By June 15, 2023October 19th, 2023No Comments

Whether it’s a startup, nonprofit, or government organization, leadership is a key factor that ensures the organization meets its goals. For nonprofits, leadership is often composed of founders who took their passion for a cause and poured it into the organization. Since nonprofits are so mission-driven, keeping that mission going after a founder or key leader leaves can be tricky. Your nonprofit employees don’t just work for you because they need to — they are usually there because they also believe in the work they are doing and in the vision of the founder or leadership team.

Successfully hiring a successor to a founder or leader can be a long process. You have to balance the long-term vision of the leader against the short- and medium-term needs of the organization. You have to find someone as committed to the cause, as knowledgeable, and as willing and able to lead as you. You also have to make sure that the new leader can inspire the existing team to maintain their passion for the cause.

Here’s how to ensure your successor is the right one for the organization:

Source early and often

Finding the right successor isn’t simply a matter of posting something on a job board. Since the process of vetting a successor can take a long time, it should be top of mind when you attend cause-focused events, interact with similar organizations, or even take stock of your current team. As you start your search, you can use this opportunity to identify and list the characteristics, background, and knowledge base that a successful successor should have. Although you probably won’t find someone who fits everything perfectly, this is also an opportunity to find someone who may have skills or knowledge that the organization lacks and is capable of bringing new strengths and approaches the mission.

Nonprofit work is often more collaborative than the private sector, so you likely have an extensive network of peers in your field that you can draw from when you begin searching. Creating a list either of prospects far before you formally start the process of vetting these candidates will give you the best chance of finding the ideal successor.

Test for an alignment of values and culture

One of the things that makes a search for a successor so difficult is the tension between the current needs and goals of your organization and the possibilities of where someone new might take it. Often, current leadership has been responsible for creating the current environment, and they don’t necessarily have an incentive to make radical changes. However, a fresh set of eyes can perceive issues that might be getting missed. This means your successor shouldn’t always be someone who will keep doing the exact same things.

It is important for the organization’s board to identify the degree they are looking for the new leader to change things up, versus hold to the existing mission and processes.  As you start vetting candidates, you should think about what can and can’t change. What are the values of your organization, and what has to be preserved? Your ideal candidate should align on these fundamental points, even if they have different strategic and tactical methods.

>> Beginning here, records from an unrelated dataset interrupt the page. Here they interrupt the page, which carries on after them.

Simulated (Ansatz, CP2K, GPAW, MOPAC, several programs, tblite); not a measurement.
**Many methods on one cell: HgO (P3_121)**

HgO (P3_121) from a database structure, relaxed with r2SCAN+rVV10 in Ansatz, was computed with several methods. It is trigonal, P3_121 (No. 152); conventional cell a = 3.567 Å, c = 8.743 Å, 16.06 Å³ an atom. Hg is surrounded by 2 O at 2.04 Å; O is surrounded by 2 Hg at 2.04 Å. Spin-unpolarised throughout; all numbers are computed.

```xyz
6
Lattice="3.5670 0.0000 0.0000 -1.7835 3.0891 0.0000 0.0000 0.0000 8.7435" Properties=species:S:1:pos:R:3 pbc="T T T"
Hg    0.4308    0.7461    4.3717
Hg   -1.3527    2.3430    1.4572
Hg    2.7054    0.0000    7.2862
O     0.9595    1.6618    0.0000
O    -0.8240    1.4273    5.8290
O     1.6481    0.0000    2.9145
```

Get input and buy-in from your team

When you consider where a change in leadership can have the most impact, staff engagement should be at the top of the list. Even if your leadership is changing for totally innocuous reasons (retirement, moving on to a new project, etc.), change can cause a great deal of stress for your team members. Thankfully, with enough planning, you can head this off.

Getting buy-in from your team members when identifying a successor can encompass several factors, but it should start with transparency. You should explain the “what” and “why” of the search as early in the process as you feel is appropriate and keep your door open to any questions or concerns.

Another way to get buy-in is to solicit feedback from your team about prospective successors or to gather information about where they’d like to see the organization go under new leadership. You can also circulate an anonymous survey to nail down what qualities they most appreciate from leadership as well as any they feel could be improved upon.

These steps might seem small, but they can go a long way towards giving your team members confidence that they have a seat at the table and that their concerns will be heard, no matter who is in leadership.

Bring them in and make sure it’s a fit

As any recruiter will tell you, some candidates can interview well, look good on paper, but still not work out. Transitioning to a successor is a high-profile and high-impact process, one option is to bring a prospect in for a part-time, consulting, or subordinate full-time role as part of their transition. In addition to the basic assessment of culture fit, face-to-face interaction with staff, and competence, you are also giving them a chance to identify organizational issues or shortcomings and to propose solutions.

This process also enables you to come up with a mutually beneficial succession arrangement. Depending on the situation, you might want to keep a founder around in a limited role, which may be aa path that offers the greatest chance of success. If you choose to make a clean break from past leadership, overlapping with their predecessor gives the new leader time to adjust to their new role and responsibilities before they are required to make impactful decisions. In either situation, giving them a limited role during a trial period can be an ideal way to assess their core competencies and leadership skills while giving you time to assess the timing and structure of the formal transition.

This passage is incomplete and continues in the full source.